The Gilbert and Sullivan Archive

The Sapphire Necklace

Libretto by Henry F. Chorley
Music by Arthur S. Sullivan


Recording (Overture):

Cover

This was Sullivan's first opera. It had a libretto by Henry F. Chorley, music critic of The Athenaeum.

Although he had written opera libretti before, including that for Vincent Wallace's The Amber Witch, Chorley's libretto was poor. In later years Sullivan admitted that no other libretto had ever tried him as much as Chorley's had. Nevertheless, Sullivan devoted much time and effort to composing this opera during the years 1863 and 1864, and produced some fine music, some of which he subsequently used in other works. The opera was in four acts and completed by 1867.

In 1868 Sullivan sold the performance rights to the music publishers Metzler and Co. for £275 and the full score was deposited with them. The original intention had been that the piece would be performed either at Covent Garden, or by a new English Opera company. In the event, the opera was never produced, nor was it published.

Sullivan bought the rights of the opera back from Metzler in 1880 just after completeing The Pirates of Penzance. At this time it, The Sapphire Necklace was known by its sub-title, The False Heiress.

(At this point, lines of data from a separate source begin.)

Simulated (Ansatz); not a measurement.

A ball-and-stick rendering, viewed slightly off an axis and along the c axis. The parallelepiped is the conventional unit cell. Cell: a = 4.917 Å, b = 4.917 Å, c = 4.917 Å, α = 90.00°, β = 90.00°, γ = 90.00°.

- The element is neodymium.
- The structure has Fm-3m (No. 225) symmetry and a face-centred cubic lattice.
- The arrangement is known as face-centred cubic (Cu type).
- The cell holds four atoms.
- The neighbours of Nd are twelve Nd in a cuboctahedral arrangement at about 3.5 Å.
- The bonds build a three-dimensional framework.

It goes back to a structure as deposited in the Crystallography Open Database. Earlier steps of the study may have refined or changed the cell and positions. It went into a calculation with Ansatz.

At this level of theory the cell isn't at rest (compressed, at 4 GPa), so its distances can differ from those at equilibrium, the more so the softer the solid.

The Overture was performed a number of times at concerts of Sullivan's music including one at the Crystal Palace, Sydenham, London on the 13th April 1867 which, besides the overture included two vocal numbers from the opera. They were a recitative and prayer beginning "Then come not yet", and a song "Over the Roof." Edith Wynne was the soprano soloist. The second song was encored.

Henry C. Lunn, editor of the Musical Times, wrote in 1863:

Of this overture to The Sapphire Necklace we may say that there is very much to admire and that, without contrasting it with mature works, it contains sufficient to show that Mr. Sullivan has power to advance to a high place provided that power be rightly directed in time...

Chorley also wrote the libretto for Sullivan's masque Kenilworth, which was relatively successful despite Chorley's libretto, and wrote the words for Sullivan's most popular part song, The Long Day Closes.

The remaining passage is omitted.